As mere mortals, we recognise that the odds of one of us becoming famous anytime soon are slim. So it was with surprise that in a small primary school in the Valley of a 1000 Hills, Lani and I became minor celebrities.
After a few shy glances and cheeky grins from the kids’ gorgeous faces, it wasn’t long before we were being swamped by children, all wanting to hug and touch the mlungus (white people) that had suddenly appeared in their school.
It was our 15 minutes of fame.
This all happened at Empilweni Primary School, a school of just over 400 students in KwaNyuswa, South Africa. We were visiting the school with our Aussie friends Liv, Katie and Rachel who have been based in South Africa for several years now. These three amazing girls are responsible for running various not-for-profit organisations and projects throughout the area. One of their recent projects was getting sponsorship for a number of the students at Empilweni to cover school uniforms and stationery packs and, despite all the work they’ve done for the school over the past few years, this was the first time that they’d had the chance to visit.

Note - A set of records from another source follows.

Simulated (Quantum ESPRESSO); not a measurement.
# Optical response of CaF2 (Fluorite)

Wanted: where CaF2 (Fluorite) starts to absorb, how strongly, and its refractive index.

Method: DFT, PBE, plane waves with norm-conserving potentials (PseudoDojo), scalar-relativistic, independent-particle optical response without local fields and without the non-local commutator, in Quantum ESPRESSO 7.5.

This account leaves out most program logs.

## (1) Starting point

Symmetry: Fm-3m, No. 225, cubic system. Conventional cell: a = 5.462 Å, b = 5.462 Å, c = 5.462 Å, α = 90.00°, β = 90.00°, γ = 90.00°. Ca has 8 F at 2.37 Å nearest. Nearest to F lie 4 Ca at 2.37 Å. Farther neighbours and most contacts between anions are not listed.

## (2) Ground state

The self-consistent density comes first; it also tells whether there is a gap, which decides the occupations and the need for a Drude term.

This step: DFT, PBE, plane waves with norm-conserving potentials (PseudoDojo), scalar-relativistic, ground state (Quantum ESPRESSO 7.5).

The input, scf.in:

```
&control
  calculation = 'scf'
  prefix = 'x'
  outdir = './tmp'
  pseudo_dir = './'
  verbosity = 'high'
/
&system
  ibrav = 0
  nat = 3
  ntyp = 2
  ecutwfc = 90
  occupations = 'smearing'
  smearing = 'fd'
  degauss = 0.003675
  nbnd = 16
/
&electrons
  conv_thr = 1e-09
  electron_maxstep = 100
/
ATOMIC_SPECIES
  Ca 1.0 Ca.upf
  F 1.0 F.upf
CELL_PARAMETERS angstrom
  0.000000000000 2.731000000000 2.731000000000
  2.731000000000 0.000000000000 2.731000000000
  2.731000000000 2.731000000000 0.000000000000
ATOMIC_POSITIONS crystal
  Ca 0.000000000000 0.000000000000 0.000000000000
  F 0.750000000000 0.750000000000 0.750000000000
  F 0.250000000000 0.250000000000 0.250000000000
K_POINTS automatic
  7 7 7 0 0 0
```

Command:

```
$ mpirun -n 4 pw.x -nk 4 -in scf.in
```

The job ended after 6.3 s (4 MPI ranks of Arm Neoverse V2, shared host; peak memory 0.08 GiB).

According to our friend Spiwe – who’s the principal of the school – this was the first time that white people had visited.
The kids had gone all out, planning a huge performance for us which involved all the year levels and included a poetry recital, songs from the junior and senior school choirs (a privilege, as the senior school choir had recently taken first place in the state school choir competition, and are currently second in the entire country), and a demonstration of traditional Zulu dancing.
Lani and I watched the concert surrounded by kids, all fascinated by our cameras and video camera and quickly made friends. They touched our hair, giggled as they stroked our arms, and played with our jewellery.
As the concert finished and the kids were ordered back to class, we suddenly found ourselves in a sea of children, each wanting to hug us goodbye and tell us that they loved us. One boy – who I guessed to be about 10 years old – told me that two days was too long to wait to see me again, and that he would miss me every minute until then.
Two days later he got the chance to see me again. We came back to the school to interview and photograph the kids who had received sponsorship thanks to the kindness of Australians. Again, we were mobbed by our new-found friends and had to drag ourselves away from them as we left the school.
It’s something that’s hard to capture on paper or in a photograph, but it was one of the most special moments of my life.